The NBA recently released its Top 75 players of all-time list, featuring some of the most well-known and respected names in the sport’s history along with a host of relatively unknown players from bygone eras.
Recently, ESPN ranked all 76 of the players included on the team.
Bringing up the rear on ESPN’s list is former Boston Celtics and Washington Capitols guard Bill Sharman, Bob Cousy’s former backcourt mate.
Sharman averaged 17.8 points, 3.9 rebounds and 3.0 assists per game over his 11-year NBA career, and he’s also known for hitting a legendary shot that would make even the great Stephen Curry blush.
The shot happened over the course of the 1957 NBA All-Star Game, during which Sharman took the ball along the far baseline and dribbled toward the sideline with mere seconds left on the clock.
Sharman is shown in the video below lining up for the heave, baseball-style, from an impossibly long distance.
According to the YouTube channel Wilt Chamberlain Archive, which posted the video and has over 67,000 subscribers, the shot from Sharman stands as the longest in NBA All-Star Game history.
A Wikipedia entry cited from Basketball-Reference.com and The Official NBA Basketball Encyclopedia said that Sharman’s famous shot occurred at the end of the first half with the West leading 43-39 at the time.
Sharman had reportedly been in the process of attempting to pass the ball to Cousy when he was forced to let the shot fly, to the delight of Eastern Conference and Celtics fans watching at the time.
Other famous players in the game including Paul Arizin of the Philadelphia Warriors, future Celtics announcer Tom Heinsohn of the Boston Celtics, and forward/center Bob Pettit of the St. Louis Hawks.
While Sharman has caught a lot of flack on social media in recent weeks from social media users who never saw him play (and have had him randomly added to their fictional Instagram teams by a random team generation app), his highlights showcasing a crafty shooting guard capable of making big plays.

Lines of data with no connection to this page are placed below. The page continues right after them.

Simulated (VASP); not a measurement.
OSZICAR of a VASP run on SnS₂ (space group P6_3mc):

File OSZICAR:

Through it all, Sharman has remained a pioneer of the game and one of its most memorable figures among dedicated basketball fans.
He won titles in the ABL, ABA and NBA while introducing the now-standard shootaround for the first time as a coach.
Sharman passed away at age 87 in 2013, but left behind a legacy that has been immortalized as a two-time Hall-of-Fame inductee and, most recently, an NBA All-Time Team honoree.
Congrats on the honor, Bill, and thanks for your contributions to the game.